It's been a good week.
Wednesday, somehow, the topic of house sparrows came up.... Oh, I remember, I was looking out the back window, watching the chickadees being chased from a feeder on the shed, 20 yds away, by the buggers. My wife and I were watching. I explained to her that they were an introduced species and were responsible for the decline of our wood*_*_*_*_*_*s, martins and other favorite native birds. Dear girl uttered the magic words....
"You should shoot them then!"
I froze for a minute, not believing my ears. We'd agreed that I was allowed to cull the squirrels that eat our shed and hunt hare when it's in season. All the "cute little birds" were excluded. If I were running for office, I'd call it a sea change. Or something else evocative and grandiose. Good news.

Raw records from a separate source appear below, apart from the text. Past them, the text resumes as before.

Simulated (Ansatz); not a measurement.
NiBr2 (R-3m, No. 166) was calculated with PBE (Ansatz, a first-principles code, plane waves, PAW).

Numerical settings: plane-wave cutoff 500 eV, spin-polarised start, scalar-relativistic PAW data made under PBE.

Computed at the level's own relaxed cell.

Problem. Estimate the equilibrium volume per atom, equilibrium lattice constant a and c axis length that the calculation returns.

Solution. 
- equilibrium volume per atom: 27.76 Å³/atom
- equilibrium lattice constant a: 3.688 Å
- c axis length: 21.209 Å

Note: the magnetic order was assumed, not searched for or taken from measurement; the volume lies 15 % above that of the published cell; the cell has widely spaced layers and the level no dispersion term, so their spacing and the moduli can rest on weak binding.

I snapped out of my stupor, grabbed and cocked the Diana 34. The CPHP slid snugly into the breach. The wife laughed, "Geeze I didn't expect it'd be right now!"
Make hay while the sun shines. Several drop.
Forward to today...
Step out the door, lean against the house. Snowing lightly, about 2" down. A half dozen limey sparrows are zipping from the apple tree to the near by feeders. A dozen or so junko's manage a few brief stays, but are mostly keeping to the trees behind the shed. The Bushnell Sportsman non-ao is set to 6x, enough to get a good aim at the 22yds to the apple tree. Takes a couple seconds to find an englishmn on my side of the tree, about 3/4 the way up. Bamph, Thwock..ticka..ticka... The bird simply falls, a small cloud of feathers fall. As usual, thru and thru, centre chest, the telltail tickas of the pellet carrying thru the twigs behind.
2 more fall similarly in the next 10 minutes, they fly off each shot, but keep coming back. 2 more seemed to have their shields up, clean misses. Nice thing about hunting sparrows with this gun, there never seems to be a mere injury. Hit'em and it's like using a 30mm canon for deer.
We got about 3" of snow down now, since this morning. It's march 29th. Geeze. This almost makes up for it!